By Brigitte L. Nacos
What are we to make of American politics and its supposed
transparency, when it takes the metamorphosis of a celebrity journalist to draw
intense national attention to decision-making based on wishful pseudo-reality
rather than on the reality with respect to Iraq? What are we to make of
American politics and its power sharing arrangement, when it takes a new
bestselling book to reveal what congressional committees and the 9/11
commission should have known a long time ago? Let me just mention the so far
most glaring revelation: According to the Washington Post, Bob Woodward reveals in “State of Denial” that “then-CIA Director George J. Tenet and his
counterterrorism chief, J. Cofer Black, grew so concerned in the summer of 2001
about a possible al-Qaeda attack that they drove straight to the White House to
get high-level attention.” Although Tenet and Black managed to pay
then-National Security Advisor Condoleezza Rice a “surprise visit” to make an
impression, “the meeting on July 10, 2001, left Tenet and Black frustrated and
feeling brushed off… Rice, they thought, did not seem to feel the same sense of
urgency about the threat and was content to wait for an ongoing policy review.”
Problem is that neither congressional committees nor the 9/11 Commission
learned of the July meeting as they investigated pre-9/11 counterterrorism
efforts and the lack thereof. Instead, the omission of the July meeting allowed
administration officials to stick to their claim that they had not ignored
warnings about Al Qaeda’s plans as expressed forcefully by Richard A. Clarke,
the White House counterterrorism advisor who had stayed on for part of the Bush
presidency.
After former President Bill Clinton defended his counterterrorism policy in
an interview with Fox News last weekend and implied that the Bush
administration had not paid enough attention to the threat of terrorism in its
first eight months, Secretary of State Rice defended the Bush administration’s record
on dealing with the threat of Islamic militants prior to the 2001 attacks at
least matched Clinton's. She said, “The notion that somehow for eight months
the Bush administration sat there and didn't do that is just flatly false."
The July 10, 2001 meeting indicates otherwise.
According to the Washington Post, “Jamie S. Gorelick, a member of the Sept.
11 commission, said she checked with commission staff members who told her
investigators were never told about a July 10 meeting. "We didn't know
about the meeting itself," she said. "I can assure you it would have
been in our report if we had known to ask about it."

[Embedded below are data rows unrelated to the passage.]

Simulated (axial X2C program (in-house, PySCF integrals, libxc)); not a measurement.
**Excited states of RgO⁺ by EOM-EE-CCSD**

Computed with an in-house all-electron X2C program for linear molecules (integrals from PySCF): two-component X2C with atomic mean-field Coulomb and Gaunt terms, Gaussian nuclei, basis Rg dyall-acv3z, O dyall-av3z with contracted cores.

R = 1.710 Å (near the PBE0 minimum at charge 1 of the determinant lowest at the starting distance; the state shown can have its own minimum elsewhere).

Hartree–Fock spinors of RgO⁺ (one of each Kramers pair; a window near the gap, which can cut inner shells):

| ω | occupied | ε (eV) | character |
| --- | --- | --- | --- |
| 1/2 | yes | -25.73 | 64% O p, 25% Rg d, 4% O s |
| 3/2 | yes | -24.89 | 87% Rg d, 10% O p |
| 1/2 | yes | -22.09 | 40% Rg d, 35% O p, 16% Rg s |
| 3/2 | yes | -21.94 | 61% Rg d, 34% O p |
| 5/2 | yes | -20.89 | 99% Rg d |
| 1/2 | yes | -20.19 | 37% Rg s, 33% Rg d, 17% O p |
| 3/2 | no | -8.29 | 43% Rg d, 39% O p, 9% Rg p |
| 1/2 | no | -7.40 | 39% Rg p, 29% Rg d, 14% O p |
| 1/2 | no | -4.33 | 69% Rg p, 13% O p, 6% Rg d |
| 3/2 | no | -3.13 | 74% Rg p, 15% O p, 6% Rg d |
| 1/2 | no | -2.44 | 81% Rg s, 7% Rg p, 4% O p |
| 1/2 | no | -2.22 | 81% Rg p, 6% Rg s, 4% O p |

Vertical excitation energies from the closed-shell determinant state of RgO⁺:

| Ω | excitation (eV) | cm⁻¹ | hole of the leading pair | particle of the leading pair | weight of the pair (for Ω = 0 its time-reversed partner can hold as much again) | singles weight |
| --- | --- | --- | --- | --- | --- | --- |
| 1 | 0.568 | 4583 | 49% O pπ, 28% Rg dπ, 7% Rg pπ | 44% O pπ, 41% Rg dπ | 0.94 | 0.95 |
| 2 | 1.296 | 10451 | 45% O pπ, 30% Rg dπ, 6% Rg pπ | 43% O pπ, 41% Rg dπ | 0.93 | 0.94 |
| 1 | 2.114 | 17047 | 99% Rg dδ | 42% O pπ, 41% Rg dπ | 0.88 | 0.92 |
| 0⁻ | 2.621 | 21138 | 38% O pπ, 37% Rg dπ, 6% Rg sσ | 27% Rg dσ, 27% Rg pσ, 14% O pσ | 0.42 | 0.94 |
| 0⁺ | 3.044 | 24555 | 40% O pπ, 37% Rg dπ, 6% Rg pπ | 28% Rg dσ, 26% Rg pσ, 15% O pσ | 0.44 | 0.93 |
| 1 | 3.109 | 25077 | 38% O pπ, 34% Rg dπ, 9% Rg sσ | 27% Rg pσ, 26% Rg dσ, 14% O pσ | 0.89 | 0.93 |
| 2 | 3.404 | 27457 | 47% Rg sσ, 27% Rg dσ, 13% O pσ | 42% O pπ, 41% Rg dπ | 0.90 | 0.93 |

Since White House and State Department officials confirmed yesterday that
the meeting on July 10th did take place, Ms. Rice’s version is not
persuasive. And the real question is, why nobody mentioned this meeting in the
first place during hearing held by the 9/11 commission and congressional
committees?
Why didn’t Mr. Tenet and Mr. Black provide the information in their several
appearances be? According to Woodward, Black "felt there were things the
commissions wanted to know about and things they didn't want to know about.”
Whatever the truth may be in this particular case and in the larger picture—there
has neither been transparency nor power sharing in the post-9/11 era.